Molly and a friend on Opera Night

Molly and a friend dressed for an evening at the opera.

Then, in December, I saw my friend Erica perform as a featured soloist in a choral concert that was held at the National Gallery of Art, which allowed me to (sort of) tic off the third criterion of my resolution.

So, if we take my resolution at purely face value, I suppose you could call it a success.  I did enjoy more art that is not opera.  I also enjoyed (and sometimes found myself unable to enjoy–I’m looking at you beautifully sung, but boring as hell Met Ernani) an enormous amount of opera.

But I still haven’t gotten out to the ballet, even though I am mesmerized by dancers and find their art to be utterly sublime.  Even though every time I see ads for the ballets being produced at the Kennedy Center I think, that looks fantastic!  And I still haven’t been to any orchestral or chamber music concerts even though there is such an abundance of them in this city.

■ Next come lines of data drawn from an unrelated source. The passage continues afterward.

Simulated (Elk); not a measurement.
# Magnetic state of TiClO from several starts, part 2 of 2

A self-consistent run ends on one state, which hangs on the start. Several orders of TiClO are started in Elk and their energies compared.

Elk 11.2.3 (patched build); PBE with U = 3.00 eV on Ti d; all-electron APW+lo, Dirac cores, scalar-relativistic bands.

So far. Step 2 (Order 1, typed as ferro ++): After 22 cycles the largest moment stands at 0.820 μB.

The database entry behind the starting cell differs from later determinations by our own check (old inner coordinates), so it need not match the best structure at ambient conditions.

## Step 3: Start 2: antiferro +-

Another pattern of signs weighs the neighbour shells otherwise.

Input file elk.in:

So here’s what I’m going to do:  just carry those two over into 2013.  I’ve already decided that I need to enjoy more music that doesn’t include singers.   Some of that music will have to be enjoyed live and in person.  So here’s the 2013 resolution:

  1. Listen to more non-vocal classical music, and discuss it in the No Voices Allowed listening club.
  2. Attend a live concert of orchestral or chamber music.
  3. Go to the god damned ballet already!  Yeesh!

In Which I Spit on your Random Act of Kindness

When my alarm went off this morning, as it usually does around 6:30, my first thought when I opened my eyes was, shit, I don’t have any milk for coffee.

For most coffee drinkers, a lack of available milk would be a minor annoyance, but not for me.  Milk is essential to the coffee-drinking experience.  And, since coffee is essential to the life-tolerating experience, I got showered and dressed as coherently as I could in my pre-caffeine state, got in the car, and made a beeline to the Starbucks drive-through where I ordered a venti pumpkin spice latte (because, since I’m here, why not?) and a breakfast sandwich.

And then something unusual happened.

When I pulled up to the window, $10 bill in hand, the green-aproned woman handed me my coffee and explained, “The person in front of you paid for your order, if you want to keep it going you can, but you don’t have to.”

I smiled.  “Wow, uh, yeah I will, but wait . . .”  Something occurred to me.  I’m all for “random acts of kindness,” but if the person in the car behind me ordered two gallons of coffee for his 8:00 AM meeting, plus a venti triple Americano for himself, and a grande hot chocolate for his carpool buddy, then that’s going to be a problem.  “What is the bill for the next guy?” I sheepishly asked.

“$7.50”

Phew.  “Yeah, ok, I’ll pay for his.”   I handed over the $10 bill.

“It’ll be just a minute on your sandwich.”

While I waited, I smiled and thought to myself that the world really is a wonderful, kind, sunny place after all . . . and then there was one of those record screech sound effects in my head.  Something wasn’t quite right about the way the barrista said, “If you want to keep it going you can.”

Keep it going?

When she came back with my sandwich, I asked, “So how long has this chain been going?  Did the guy in front of me start it?”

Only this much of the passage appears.